The fund house's plan is that it would stop the on-demand redemptions that open-end funds normally have but keep redeeming the money as and when it was able to either sell the bonds, or when their maturity ended, redeem them with the company issuing the bonds. The interest payments on the bonds would also be disbursed as and when they came in. This would be an orderly winding up of the funds.
Most importantly, it was clear that there was no real problem with the underlying investments. It was just that the bond markets had frozen, making it impossible to run the funds as normal open-end funds. On the 9th of June, investors were to participate in an e-voting process to authorise the entire process, which SEBI had approved. However, before that stage, four court cases have interrupted the process. The legal process eventually reached the highest court and culminated in the e-voting process supervised by a court-appointed observer in which for all six funds, greater than 90 per cent of investors approved of the orderly winding-up that could have been initiated six months ago. The court will issue its order based on all these events next week.

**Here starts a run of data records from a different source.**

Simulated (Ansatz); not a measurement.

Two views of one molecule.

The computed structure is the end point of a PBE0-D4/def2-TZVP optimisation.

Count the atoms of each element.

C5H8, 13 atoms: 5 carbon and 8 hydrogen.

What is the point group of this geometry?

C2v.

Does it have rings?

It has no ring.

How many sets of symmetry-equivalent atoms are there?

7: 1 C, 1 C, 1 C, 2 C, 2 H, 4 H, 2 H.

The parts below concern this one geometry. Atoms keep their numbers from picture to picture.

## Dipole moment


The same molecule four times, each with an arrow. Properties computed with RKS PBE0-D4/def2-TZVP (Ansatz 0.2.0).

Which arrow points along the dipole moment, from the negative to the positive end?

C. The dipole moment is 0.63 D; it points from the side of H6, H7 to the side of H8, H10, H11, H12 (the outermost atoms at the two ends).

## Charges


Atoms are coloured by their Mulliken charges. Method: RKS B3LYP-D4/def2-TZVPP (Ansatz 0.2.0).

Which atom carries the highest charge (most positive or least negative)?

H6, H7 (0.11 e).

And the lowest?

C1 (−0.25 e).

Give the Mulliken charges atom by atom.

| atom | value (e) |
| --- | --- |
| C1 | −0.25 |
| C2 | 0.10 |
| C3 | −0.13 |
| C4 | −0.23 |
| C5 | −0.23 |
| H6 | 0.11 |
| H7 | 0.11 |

However, this course of events raises some troubling questions. Can a tiny number of investors, if they are rich enough to hire powerful and clever lawyers, derail and delay normal fund-management and administration processes? At any point of time, a certain number of investors are dissatisfied with the way any mutual fund is being run. Depending on the circumstances, this proportion can be more or less. During the Franklin affair, there was this clear sense that some advisors and distributors who had advised their clients to invest in unsuitable funds were stoking the fire in order to pass the buck. What kind of actions of the fund management are open to a legal challenge? Up until now, this question had never come up.
Now, one hopes that the final decision of the court makes it clear that in such matters, quick and decisive action by the regulator is most important and motivated parties are discouraged from using the legal system to harm the interests of other investors.